Rep. Young citing Holocaust in gun control debate is disrespectful

During U.S. Rep. Don Young’s recent speaking engagement with the Alaska Municipal League, he used the Holocaust as an example of what happens when a population of people do not have access to firearms. The atrocities committed during the Holocaust were not the result of the Jewish population not having guns. To suggest any correlation between the two is to ignore history.


Adolf Hitler became chancellor of Germany in 1933. His Third Reich was methodical in their attempts to isolate and eliminate the Jewish population which at the time comprised about 1.7 percent of the entire population of Europe. After segregating all the Jews, removing their access to financial support, denying them the ability to make a living, confiscating all property, closing any and all escape routes, poisoning the non Jewish population through propaganda against the Jews and severely punishing anyone who provided any type of support to any Jewish person, the stage was set. Hitler’s “final solution” was underway.

By 1943 Germany and its Axis partners had conquered, occupied or annexed most of Europe. The armies and governments of numerous countries throughout Europe including France, Poland and Belgium fell under the annihilating onslaught of the Third Reich. During their murderous rampage the Reich was successful in slaughtering two out of every three European Jews. Along with the 6 million Jewish deaths were another 5 million human beings the Reich felt did not fit the Aryan ideal. These staggering figures do not include the thousands of babies, infants and children that were murdered before their births could be recorded or were left dying on the streets.

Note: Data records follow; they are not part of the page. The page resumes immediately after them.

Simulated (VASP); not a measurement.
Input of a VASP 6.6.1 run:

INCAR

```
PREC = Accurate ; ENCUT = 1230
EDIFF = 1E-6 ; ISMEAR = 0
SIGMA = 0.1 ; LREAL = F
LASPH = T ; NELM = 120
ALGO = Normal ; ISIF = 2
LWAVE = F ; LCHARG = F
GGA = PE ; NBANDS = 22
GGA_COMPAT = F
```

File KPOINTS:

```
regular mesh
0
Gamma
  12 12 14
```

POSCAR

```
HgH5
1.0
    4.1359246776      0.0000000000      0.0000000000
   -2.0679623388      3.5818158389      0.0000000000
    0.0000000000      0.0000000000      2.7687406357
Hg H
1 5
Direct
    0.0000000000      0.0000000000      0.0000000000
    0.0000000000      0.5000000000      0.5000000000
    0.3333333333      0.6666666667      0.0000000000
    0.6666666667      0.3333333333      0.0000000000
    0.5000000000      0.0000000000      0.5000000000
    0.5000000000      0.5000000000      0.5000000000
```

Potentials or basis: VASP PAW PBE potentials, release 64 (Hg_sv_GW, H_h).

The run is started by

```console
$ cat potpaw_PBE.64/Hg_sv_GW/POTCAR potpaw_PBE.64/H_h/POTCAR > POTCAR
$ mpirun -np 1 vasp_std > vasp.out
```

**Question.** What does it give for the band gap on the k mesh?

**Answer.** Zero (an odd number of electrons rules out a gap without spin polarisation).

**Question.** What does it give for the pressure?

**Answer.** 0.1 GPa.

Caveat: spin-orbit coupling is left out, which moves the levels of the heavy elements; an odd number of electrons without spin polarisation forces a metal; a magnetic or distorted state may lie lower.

It is preposterous to assume that guns would have allowed the Jewish population, or any of the other murdered individuals of any of these countries to mount a successful defense against the existing police states or the German army.

To use the Holocaust in any part of the debate on gun control is monumentally disrespectful to the millions who lost their lives. It perpetuates the myth that Jewish residents could have withstood the onslaught of the German Reich.

And for those around the world who mourn the loss of loved ones, it trivializes the horrendous reality of what happened.